Wednesday, December 10, 2008

The Big 3 Cash Burn

Imagine that you own a house in a cold place at a cold time of year, such as Washington, D.C., in the middle of December. Now imagine that all the windows in the house are broken, so that it is costing you an extra $100 a day to heat the house.

You wouldn’t say, “Oh, all the holidays are coming up. I’ll wait till the end of January to fix the windows.” As long as the windows are broken, you would be burning through $100 a day without doing anything, and in financial terms, that’s a disaster. You wouldn’t go to the family dinner in this situation. Instead, you would ask all your family members, “Please come over to my house and help me fix my broken windows.”

One of the unfortunate effects of the dot-com boom of 1999 is that it persuaded people that “cash burn” was a normal, acceptable part of business life. It really isn’t any better than the phrase suggests. I have never seen anyone shoveling dollar bills into a furnace and burning them up. That would be insane. Yet businesses do equivalent things and treat them as if it is perfectly normal.

And this is why the Detroit Bailout will probably not pass Congress in its current form. The Big 3 automakers are burning through not $100 a day, but around $200 million. Their cash burn might be more than $100 a day per worker. This is in an industry where many workers are paid around $100 a day. It’s a situation that they ought to be treating like a disaster, and working overtime to correct as fast as they can.

But the bailout legislation currently being considered essentially pays the Big 3 to procrastinate, to put off the fixes they need until late in January. By then, between them, they might have lost another $10 billion. And when we say “lost,” it’s not just an accounting word. It really means “lost,” as in, “no chance of ever getting it back.”

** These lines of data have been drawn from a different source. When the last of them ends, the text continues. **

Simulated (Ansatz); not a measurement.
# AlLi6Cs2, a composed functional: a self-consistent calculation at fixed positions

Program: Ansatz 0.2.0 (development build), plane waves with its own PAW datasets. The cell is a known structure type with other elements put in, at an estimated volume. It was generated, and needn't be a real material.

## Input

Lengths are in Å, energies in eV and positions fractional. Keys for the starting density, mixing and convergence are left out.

The bailout should require immediate restructuring as a precondition. It should require Detroit to treat its situation as the emergency it is. After all, no bailout from Washington could ever be large enough to save the U.S. auto industry. The only thing that can save the industry is restructuring, so that it is spending its money on the right things. If the companies postpone this restructuring because they are getting government money, that decreases their chances of surviving in the longer term. It will be hard to find 50 senators who would vote for that.